UK construction suffers biggest drop in activity since Brexit vote due to snow disruption in March

The latest Purchasing Managers’ Index for the sector came in at 47, down from 51.4 in February and below the 50 point which separates expansion from contraction

A wave of cold weather from Russia, bringing heavy snowfall, hit the UK in February. Another freezing wave, nicknamed the ‘Mini Beast from the East’ hit the UK in March
A wave of cold weather from Russia, bringing heavy snowfall, hit the UK in February. Another freezing wave, nicknamed the ‘Mini Beast from the East’ hit the UK in March

The UK construction industry suffered its biggest drop in activity since the 2016 Brexit vote in March thanks to severe weather disruption due to the “Beast from the East”.

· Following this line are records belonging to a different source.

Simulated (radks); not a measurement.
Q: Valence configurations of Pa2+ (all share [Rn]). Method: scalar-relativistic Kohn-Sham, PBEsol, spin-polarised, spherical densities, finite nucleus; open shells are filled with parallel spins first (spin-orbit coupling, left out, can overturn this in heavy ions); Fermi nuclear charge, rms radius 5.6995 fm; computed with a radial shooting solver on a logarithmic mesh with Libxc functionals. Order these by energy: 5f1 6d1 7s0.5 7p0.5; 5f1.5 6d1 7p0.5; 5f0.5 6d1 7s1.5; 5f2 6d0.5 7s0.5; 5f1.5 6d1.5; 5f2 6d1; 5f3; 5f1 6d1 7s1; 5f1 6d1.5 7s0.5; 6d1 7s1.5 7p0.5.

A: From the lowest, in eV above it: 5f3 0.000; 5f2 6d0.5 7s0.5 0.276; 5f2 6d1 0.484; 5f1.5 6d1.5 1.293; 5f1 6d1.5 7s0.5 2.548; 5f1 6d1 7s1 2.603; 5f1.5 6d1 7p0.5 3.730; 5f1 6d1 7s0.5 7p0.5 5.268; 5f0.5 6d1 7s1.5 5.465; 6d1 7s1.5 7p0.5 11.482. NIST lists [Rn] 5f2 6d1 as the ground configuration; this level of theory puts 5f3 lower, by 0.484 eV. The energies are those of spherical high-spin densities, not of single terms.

The latest Purchasing Managers’ Index (PMI) for the sector came in at 47, down from 51.4 in February and below the 50 point which separates expansion from contraction.

City of London analysts had pencilled in a reading of 50.8.

Civil engineering saw its biggest drop in activity in five years. Commercial construction also fell sharply. Housebuilding, however, fared better in the month.

“Snow-related disruption was a key factor behind the marked decline in activity on site reported by survey respondents,” said Tim Moore of IHS Markit, which compiles the survey.

Biggest drop since Brexit vote

The latest estimate from the Office for National Statistics is that construction, which accounts for around 6 per cent of GDP, grew by 5.7 per cent in 2017, although it contracted by 0.1 per cent in the final quarter.

In the immediate wake of the June 2016 Brexit vote the construction PMI sank from 51.2 to 46 as builders and investors put projects on immediate hold.

However, by September, the index had bounced back sharply as general confidence recovered.

A wave of cold weather from Russia, bringing heavy snowfall, hit the UK on 24 February 2018. Another freezing wave, nicknamed the “Mini Beast from the East” hit the UK on 17 March.

The latest PMI survey also showed new orders contracting for a third successive month.

“Though March’s figures could be viewed as a temporary blip, without a strong pipeline of work, and strong risk strategies in place, the sector’s health remains in question as we’re still a long way off seeing it operate the way it has over the last year,” said Duncan Brock of the Chartered Institute of Procurement & Supply.

On Tuesday the PMI for manufacturing in March was reported to be 55.1, signalling that output in the sector slowed sharply in the first quarter of 2018.

The March PMI for the UK’s dominant services sector will be released on Thursday.